How many people do you have analysing and assessing your costs and how many do you have analyzing and assessing the speed of your business?

If you’re like most organisations you will have a small army of accountants looking at your costs on an ongoing basis, and you will also hold each of your managers to account on their management of costs against your agreed budgets. Significant resources and management time will be spent each month, each week and each day on your cost performance, and a negative variance against expectation will lead to immediate action.

Conversely, I would expect that, although you regularly review the speed of delivery of your products and services to your customers, you will not be managing speed right across your business and will have few, if any people, with a sole focus on analyzing and assessing organisational-wide pace.

And yet, in our increasingly connected world organisational ‘speed management’ is equally, if not more important, than ‘cost management’ to your survival and success. What’s more improving pace reduces cost, raises revenue and drives efficiency, as it increases your operational capacity, gets you to market quicker, lowers inventories and working capital investment, and increases customer satisfaction and loyalty.
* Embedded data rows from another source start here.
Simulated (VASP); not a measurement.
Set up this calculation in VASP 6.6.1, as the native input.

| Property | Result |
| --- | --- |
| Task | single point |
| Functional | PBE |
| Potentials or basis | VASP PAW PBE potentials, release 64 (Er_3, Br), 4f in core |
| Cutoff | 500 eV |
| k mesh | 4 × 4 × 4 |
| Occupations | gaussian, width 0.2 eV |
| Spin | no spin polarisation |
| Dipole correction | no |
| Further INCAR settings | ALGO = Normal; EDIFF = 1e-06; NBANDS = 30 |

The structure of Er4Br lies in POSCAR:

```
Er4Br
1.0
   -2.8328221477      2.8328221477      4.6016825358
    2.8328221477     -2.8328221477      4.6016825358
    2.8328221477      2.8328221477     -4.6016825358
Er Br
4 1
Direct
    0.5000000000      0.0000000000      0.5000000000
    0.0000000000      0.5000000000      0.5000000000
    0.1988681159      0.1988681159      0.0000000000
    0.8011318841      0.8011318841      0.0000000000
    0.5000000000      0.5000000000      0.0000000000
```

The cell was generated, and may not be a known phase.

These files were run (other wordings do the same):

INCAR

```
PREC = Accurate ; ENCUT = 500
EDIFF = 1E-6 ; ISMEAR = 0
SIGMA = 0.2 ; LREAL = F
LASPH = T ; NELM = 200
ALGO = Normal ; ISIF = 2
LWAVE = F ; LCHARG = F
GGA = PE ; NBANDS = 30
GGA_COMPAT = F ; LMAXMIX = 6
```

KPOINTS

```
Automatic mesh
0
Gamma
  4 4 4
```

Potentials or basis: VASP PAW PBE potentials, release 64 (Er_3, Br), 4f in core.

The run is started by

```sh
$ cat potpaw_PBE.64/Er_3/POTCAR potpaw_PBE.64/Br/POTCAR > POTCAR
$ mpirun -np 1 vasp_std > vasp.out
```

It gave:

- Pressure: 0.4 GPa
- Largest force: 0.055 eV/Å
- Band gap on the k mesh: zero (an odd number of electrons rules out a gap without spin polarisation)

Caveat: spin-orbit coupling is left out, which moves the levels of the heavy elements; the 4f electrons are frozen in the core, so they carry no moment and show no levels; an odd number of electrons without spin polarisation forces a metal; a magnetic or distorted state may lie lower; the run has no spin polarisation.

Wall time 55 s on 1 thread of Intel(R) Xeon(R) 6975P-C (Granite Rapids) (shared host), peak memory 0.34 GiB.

All cars need a speedometer as well as a fuel gauge, and businesses are no different. In addition to customer delivery times, here are 10 other critical ‘speed management’ indicators that you should be managing and holding your managers to account against:

  1. Speed of new product and service development
  2. Speed of product and service ‘manufacture’
  3. Speed of product and service ‘manufacture’ to sale
  4. Speed of customer issue resolution
  5. Speed of supplier order turnaround
  6. Speed of call answering
  7. Speed of decision-making
  8. Speed of planning process
  9. Speed of capability development
  10. Speed of project implementation

Which of these 10 indicators do you currently manage, and which do you need to increase your focus and attention?